The only test that truly validates a backup is the restore. Nobody disputes that in theory. In practice, restores in many companies only happen when there’s a real fire — and that’s when the surprises arrive: the backup is there but unreadable. The tape library has thrown errors for three months that nobody prioritised. The M365 restore works in theory, but the OAuth tokens have expired.
For years we have recommended a simple format to our clients: the Backup Test Day. Monthly, ideally on a fixed date (e.g., second Wednesday). 30 minutes per restore scenario, four rotating scenarios — one quarter covered in four months. Documented, with checklist, with named responsibles.
This article shows how we set up the Backup Test Day in client projects — including the question of what must be documented and why.
Why 30 Minutes
The most common excuse against restore testing: “We don’t have time.” True — but 30 minutes per month every IT lead has. The trick: you don’t test a complete disaster-recovery run, you test a single scenario in its natural time frame.
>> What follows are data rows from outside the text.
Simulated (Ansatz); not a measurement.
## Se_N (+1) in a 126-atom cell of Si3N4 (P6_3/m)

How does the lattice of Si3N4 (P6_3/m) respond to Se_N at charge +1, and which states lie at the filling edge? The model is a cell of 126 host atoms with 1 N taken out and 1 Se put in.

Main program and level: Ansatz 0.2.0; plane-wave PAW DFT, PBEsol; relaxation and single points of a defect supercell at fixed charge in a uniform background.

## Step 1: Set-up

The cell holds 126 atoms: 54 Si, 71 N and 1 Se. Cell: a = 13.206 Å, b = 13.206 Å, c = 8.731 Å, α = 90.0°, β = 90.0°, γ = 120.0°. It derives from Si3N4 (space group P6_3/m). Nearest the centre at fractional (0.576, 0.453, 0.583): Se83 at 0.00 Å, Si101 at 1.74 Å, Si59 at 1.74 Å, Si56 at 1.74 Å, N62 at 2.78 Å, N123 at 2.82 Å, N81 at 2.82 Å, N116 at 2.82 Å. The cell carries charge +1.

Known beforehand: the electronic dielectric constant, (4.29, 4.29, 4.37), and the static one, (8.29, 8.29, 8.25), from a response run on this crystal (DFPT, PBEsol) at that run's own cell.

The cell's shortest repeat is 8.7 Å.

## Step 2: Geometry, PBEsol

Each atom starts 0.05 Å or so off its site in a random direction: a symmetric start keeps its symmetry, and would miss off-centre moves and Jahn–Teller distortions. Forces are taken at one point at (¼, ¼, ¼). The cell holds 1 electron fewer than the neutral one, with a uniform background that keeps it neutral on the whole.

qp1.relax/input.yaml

A PBS restore of a small test VM actually takes 5–15 minutes — with documentation, verify, and cleanup you end up at 30 minutes. A TrueNAS snapshot restore of a single dataset or single file takes minutes. Four scenarios x 30 minutes = two hours per quarter — and after one year you have 48 documented restore tests, which any insurance and NIS2 auditor accepts.
The Four Standard Scenarios
We rotate through four monthly blocks:
| Month | Scenario | Goal |
|---|---|---|
| Jan / May / Sep | PBS restore of a VM | Verify hypervisor and image backup layer |
| Feb / Jun / Oct | TrueNAS snapshot restore | Verify storage snapshots and ZFS replication |
| Mar / Jul / Nov | M365 restore (Veeam / AvePoint) | Verify cloud backup layer |
| Apr / Aug / Dec | Tape or cloud-tier restore | Verify air-gap / long-term backup |
Each scenario has its own checklist — deliberately limited to 10–15 items. Tick them off and the scenario is validated.
Scenario 1: PBS Restore of a VM (30 Minutes)
Preparation (5 minutes)
- Pick a test VM ID — a production VM with a small footprint (e.g., a print server, 8–20 GB)
- Check target storage — where does the restore land? Which storage has enough free space?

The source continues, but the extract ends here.